Well, that does at least answer my immediate question about why I would ever swap from expensive RAM to really expensive RAM:) Feels niche, but when you want it it's a good idea.
With X11 it's not that bad (buffers are pre-allocated), but with Wayland allocations are a lot more dynamic, so running low on VRAM can easily crash the whole desktop. I just had a few of such crashes with Hyprland+llama-server+KVM switching between computers without freeing VRAM.
That page also has a fuse filesystem implementation on top of opencl - https://github.com/Overv/vramfs - which may be more compatible.
Edit: Although, this is predicated on the system being able to release VRAM that is acting as swap when it's time to start a game. Can it do that?
>Sequential throughput: ~1.3 GB/s
[on a RTX 3070 Laptop]
This RTX 3070 chip is on PCIe 4.0 x16 which should give 64GB/s. The 8GB of GDDR6 is 448GB/s.
Swapping to an NVMe drive would be twice as fast, but with higher latency.
>GpuRamDrive
>Create a virtual drive backed by GPU RAM.
https://github.com/prsyahmi/GpuRamDrive
Fork with AMD support:
Well, GPUs also have stupid amounts of compute on them. I have to imagine that there is some kind of database format that's useful with GPU compute attached.
Since the data is already in VRAM, the GPU can sort, join, or otherwise manipulate data as needed.
sounds VERY low, also, wouldn't random read/write speed be MUCH more relevant here?
Now if it could be dynamically used and vacated on other GPU workloads?
The reason I wrote this is I run this laptop in hybrid (AMD display + NVIDIA as swap). So all at VRAM was going to waste.
On your question re: switchable swap. It's on my to-do list ;)
Edit: Their benchmarks are also run using ZRAM, which compresses pages before writing to swap. Not sure what the performance overhead of that is, but it's probably quite a bit.
First of all, it's a userspace program hooking the nbd driver, which is known for being slow. It also uses a bounce buffer in userspace before transferring to the GPU. So when the kernel needs to swap a page, it has to first copy it into a userspace facing buffer. The userspace program that has to wake back up and issue the cuda operation to copy the page into device memory.
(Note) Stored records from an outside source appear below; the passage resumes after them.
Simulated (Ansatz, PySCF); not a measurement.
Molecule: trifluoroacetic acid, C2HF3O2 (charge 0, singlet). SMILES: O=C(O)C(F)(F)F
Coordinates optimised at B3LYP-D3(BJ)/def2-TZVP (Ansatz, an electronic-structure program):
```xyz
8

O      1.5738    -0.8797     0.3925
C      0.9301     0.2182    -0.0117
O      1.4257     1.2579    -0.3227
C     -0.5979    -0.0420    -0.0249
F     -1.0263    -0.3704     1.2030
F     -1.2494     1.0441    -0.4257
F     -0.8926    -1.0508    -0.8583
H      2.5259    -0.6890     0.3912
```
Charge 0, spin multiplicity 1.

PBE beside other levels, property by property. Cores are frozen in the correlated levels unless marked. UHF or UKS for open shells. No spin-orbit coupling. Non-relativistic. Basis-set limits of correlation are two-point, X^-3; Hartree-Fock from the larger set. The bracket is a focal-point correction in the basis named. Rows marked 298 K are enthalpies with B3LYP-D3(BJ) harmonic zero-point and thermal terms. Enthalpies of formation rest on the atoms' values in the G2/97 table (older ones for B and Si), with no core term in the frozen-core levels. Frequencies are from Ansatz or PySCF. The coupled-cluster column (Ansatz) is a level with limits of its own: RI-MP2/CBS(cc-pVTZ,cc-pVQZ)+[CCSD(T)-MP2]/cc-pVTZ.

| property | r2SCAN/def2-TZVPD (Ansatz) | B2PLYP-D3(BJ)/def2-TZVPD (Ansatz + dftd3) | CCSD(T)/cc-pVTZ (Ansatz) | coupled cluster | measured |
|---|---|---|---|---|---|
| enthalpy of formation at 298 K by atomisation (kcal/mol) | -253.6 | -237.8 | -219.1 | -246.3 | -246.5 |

nbd also doesn't really do a good job of supporting high queue depth or merging adjacent accesses. So if the kernel is issuing a bunch of 4K page swaps without any coalescing, you're going to end up with at least million kernel/userspace context switches per second just to handle 4 GB/s (4 GB / 4K page), let alone 64 GB/s. And that's just the NBD portion, forget the mess that is the NVIDIA driver. PCIe can move a lot of data, but in order to get anything even resembling the full bandwidth, you have to have use DMA engines with long page lists. Having to set up a transfer for every 4K page over PCIe will not reach full saturation of the bus.
Swapping to NVMe is a very optimized path -> the swapper can submit lists of pages directly to the NVMe driver and the controller can DMA them directly out of RAM, no copies or context switches CPU side at all.
This could probably be improved by migrating to the ublk driver as it might let you avoid the userspace bounce buffer. It'd also be able to have multiple write queues to at least set up CUDA copies in parallel.
RAM/VRAM don’t degrade from use.
I believe within 2-3 years databases and data warehouses on GPU will be common. The widespread use of agents to query data will be a part of this, as there will be a need to run far more queries at lower latency than needed for the ETL and BI workloads of the past.
In the end I just had to bite the bullet and take a gamble on finding ECC DDR4 RAM that would work with the ancient AMD chipset...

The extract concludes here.